The Dollmaker of Krakow by R.M. Romero; Delacorte Press, 2017, ISBN 97815247-15403; 316 pages plus notes; $16.99.
By Donald H. Harrison
SAN DIEGO — R.M. Romero has written a fairy tale that couldn’t possibly have a happy ending.
Written for students in the middle school grades, The Dollmaker of Krakow is set in Poland during the Holocaust. From the troubled “Land of the Dolls,” the soul of a wise and perceptive doll named Karolina was blown by a gentle wind to the shop in Krakow of a dollmaker. Once she animated a doll’s body, Karolina could talk, emote, empathize—in fact she was human in almost every way, except for the fact that she was tiny and made of wood.
On arrival in Krakow, she thought she had escaped her troubled land where rats had overthrown the rightful king and queen and treated all the dolls like slaves. However, the human world soon became more and more parallel after the Germans invaded Poland
The Dollmaker, Cyril Brzezick, was a kindly but lonely man, who was imbued with magical powers. He was enchanted by Karolina and treated her like a daughter. One day, a Jewish girl named Rena visited the shop, with her father Jozef, a symphony violinist. Cyril, who was a Christian of German descent, found in Jozef a friend with a soul as sensitive as his. Karolina and Rena, meanwhile, became the best of friends.
Karolina was not the only special doll carried by the breeze from the Land of the Dolls. Fritz was another. He ended up with Erich Brandt, who became an officer with the Nazi SS, which oversaw the humiliation, imprisonment, and murder of Jews.
Brandt recognized that Karolina was alive like his doll, Fritz, had been before Brandt had tossed him into a fire. As Brzezick was of partial German descent, Brandt thought they might be friends. However, their values were very different, and the course of their lives diverged widely after the family of Rena and Jozef, along with the other Jews of Krakow, were penned up in a ghetto. The Dollmaker wanted to use his powers for good; Brandt, who was morally weak, believed all the lies told to him by his Nazi superiors.
Eventually, Brzezick, at great risk to his life, with Karolina’s help, devised a plan to try to extract Rena and other Jewish children from the ghetto and send them to safety under the protection of a kindly Catholic priest.
I’ll not spoil the rest of the story with other details.

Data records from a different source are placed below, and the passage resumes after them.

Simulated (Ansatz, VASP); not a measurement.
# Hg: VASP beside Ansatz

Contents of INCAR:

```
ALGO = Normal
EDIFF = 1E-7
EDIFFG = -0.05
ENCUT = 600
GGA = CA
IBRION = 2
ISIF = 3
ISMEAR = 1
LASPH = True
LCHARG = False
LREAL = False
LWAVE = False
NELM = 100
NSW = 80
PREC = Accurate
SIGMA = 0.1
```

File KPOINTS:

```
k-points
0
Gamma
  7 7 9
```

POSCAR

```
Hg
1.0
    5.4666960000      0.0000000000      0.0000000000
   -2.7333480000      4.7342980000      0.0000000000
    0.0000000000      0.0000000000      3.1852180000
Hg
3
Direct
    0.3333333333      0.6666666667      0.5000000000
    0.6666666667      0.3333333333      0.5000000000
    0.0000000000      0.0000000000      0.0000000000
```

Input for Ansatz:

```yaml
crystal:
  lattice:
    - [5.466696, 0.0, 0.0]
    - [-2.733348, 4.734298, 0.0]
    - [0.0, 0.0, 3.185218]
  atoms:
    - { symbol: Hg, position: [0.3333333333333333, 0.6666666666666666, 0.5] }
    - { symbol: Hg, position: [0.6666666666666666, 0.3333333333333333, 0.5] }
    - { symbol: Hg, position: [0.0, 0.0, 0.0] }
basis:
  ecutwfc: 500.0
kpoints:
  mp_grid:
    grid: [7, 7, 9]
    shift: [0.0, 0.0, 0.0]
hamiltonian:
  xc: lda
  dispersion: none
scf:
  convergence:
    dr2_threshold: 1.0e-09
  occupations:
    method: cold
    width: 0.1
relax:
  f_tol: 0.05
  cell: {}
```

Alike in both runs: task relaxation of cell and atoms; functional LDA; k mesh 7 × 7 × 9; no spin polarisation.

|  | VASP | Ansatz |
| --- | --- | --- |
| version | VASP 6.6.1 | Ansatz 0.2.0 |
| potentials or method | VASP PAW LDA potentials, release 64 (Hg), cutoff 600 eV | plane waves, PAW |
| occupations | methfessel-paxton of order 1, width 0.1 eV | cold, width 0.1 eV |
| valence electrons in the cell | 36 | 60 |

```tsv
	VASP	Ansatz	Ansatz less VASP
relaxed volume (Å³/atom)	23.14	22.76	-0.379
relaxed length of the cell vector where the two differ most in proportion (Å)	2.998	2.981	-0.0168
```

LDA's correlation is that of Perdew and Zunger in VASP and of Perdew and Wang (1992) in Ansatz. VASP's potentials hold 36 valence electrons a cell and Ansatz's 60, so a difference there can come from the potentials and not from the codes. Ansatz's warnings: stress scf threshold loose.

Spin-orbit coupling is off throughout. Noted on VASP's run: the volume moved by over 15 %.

I found myself wondering whether the story about the suffering of Jozef and Rena, which closely follows the historic pattern of the Holocaust, will be understood by students as a depiction of something that really happened, whereas the war between the rats and the dolls is strictly from Ms. Romero’s imagination.
Notwithstanding this doubt, I’m happy to recommend this book as important reading for youngsters, provided their teachers, parents, or guardians read it first, so they will be prepared to discuss it and elucidate upon its themes.